Texas seeks proposals for data center consolidation

07.04.2006
The state of Texas is seeking proposals from outsourcers to consolidate 31 data centers consisting of 16 mainframes, 7,000 severs and more than 500 positions -- part of an effort to cut costs and eliminate duplication.

Texas last week issued a request for proposals from outsourcers, and vendors have until end of May to respond. The plan is to make a decision by year's end, said Leslie Mueller, assistant director for customer services at the state's IT oversight agency, the Department of Information Resources, in Austin.

The Texas agency believes it "can get tremendous value" by eliminating duplications in its infrastructure, said Mueller.

The state legislature mandated the consolidation in a measure approved last summer, and a state analysis of IT spending estimated that total annual data center operating costs are about US$107 million. The state hasn't decided how many data centers will remain after the consolidation is completed.

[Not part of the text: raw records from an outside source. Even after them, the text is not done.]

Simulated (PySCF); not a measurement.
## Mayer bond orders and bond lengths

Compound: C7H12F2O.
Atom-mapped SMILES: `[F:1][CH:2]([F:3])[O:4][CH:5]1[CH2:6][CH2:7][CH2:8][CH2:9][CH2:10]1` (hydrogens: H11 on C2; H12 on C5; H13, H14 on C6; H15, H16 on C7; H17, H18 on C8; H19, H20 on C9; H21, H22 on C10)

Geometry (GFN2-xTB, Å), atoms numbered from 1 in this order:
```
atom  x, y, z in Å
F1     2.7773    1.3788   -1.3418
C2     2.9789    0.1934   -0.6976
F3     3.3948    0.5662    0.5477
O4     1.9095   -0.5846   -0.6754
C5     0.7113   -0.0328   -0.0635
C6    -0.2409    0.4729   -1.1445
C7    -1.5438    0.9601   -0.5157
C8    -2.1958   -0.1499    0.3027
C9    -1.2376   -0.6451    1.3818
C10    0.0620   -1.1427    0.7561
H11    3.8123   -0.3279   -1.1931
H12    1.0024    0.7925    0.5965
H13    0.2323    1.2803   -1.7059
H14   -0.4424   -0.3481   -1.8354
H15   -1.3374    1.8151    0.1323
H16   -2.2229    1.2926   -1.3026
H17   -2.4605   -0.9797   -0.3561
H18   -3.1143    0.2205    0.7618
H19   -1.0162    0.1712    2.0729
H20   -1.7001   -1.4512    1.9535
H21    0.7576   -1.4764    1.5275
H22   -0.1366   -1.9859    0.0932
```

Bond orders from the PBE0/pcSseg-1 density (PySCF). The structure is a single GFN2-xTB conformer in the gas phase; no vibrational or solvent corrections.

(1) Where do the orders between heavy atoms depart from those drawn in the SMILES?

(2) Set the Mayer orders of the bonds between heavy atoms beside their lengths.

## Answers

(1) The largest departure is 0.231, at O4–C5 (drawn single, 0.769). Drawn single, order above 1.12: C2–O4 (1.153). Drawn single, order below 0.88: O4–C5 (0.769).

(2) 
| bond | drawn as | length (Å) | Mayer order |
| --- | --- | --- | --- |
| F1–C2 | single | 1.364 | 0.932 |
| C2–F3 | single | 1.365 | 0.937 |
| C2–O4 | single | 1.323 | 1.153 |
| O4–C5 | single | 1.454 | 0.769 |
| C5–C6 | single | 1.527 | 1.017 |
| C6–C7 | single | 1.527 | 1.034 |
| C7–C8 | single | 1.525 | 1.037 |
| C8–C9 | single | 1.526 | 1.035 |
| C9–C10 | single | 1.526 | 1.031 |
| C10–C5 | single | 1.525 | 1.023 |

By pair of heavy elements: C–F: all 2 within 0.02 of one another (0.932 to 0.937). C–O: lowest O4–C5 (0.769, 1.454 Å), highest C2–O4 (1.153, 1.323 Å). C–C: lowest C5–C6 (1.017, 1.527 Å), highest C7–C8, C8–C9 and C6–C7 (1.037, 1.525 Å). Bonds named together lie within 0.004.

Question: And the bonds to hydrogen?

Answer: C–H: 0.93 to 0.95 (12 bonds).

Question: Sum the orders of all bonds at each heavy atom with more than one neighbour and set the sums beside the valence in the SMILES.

Texas is hardly alone, although its consolidation project is one of the largest. Many states are also moving into shared services delivery. Shared services offerings include data center services, communications, payments and disaster recovery as a service, according to a recently released survey by the National Association of Chief Information Officers (NASCIO).

The survey, which drew on responses from 34 states including Texas, Maryland, Massachusetts and New Jersey, showed a solid push at the state level toward shared services and consolidation. For instance, about 77 percent of the states said they had either consolidated data centers or had projects in progress. When it came to offering shared data center services, nearly 85 percent reported projects completed or under way. Other shared services were popular with state officials as well, including portals, security, disaster recovery and telecommunications.

The results "we're higher than I expected them to be," said John Gillispie, chief operating officer for Iowa's Information Technology Enterprise and co-chair of the NASCIO committee that conducted the survey and reported some of the findings. "I think everybody is seeking efficiency."

There are a number of factors driving state action, including aging IT workforces, legacy systems and the advent of technologies many staffs aren't prepared for, said John Lovelock, an analyst at Gartner Inc. The Stamford, Conn., research firm predicts that by 2010 at least half of all major governments will investigate outsourcing initiatives to support major operations.

Lovelock sees the use of shared services as "an enabling step" that moves a state closer to outsourcing because it's "taking responsibility a half a step away" from the state agency that uses the service.

The data center consolidation in Texas, for instance, is seen as a step toward improving interoperability between various agencies, setting the stage for the use of shared services.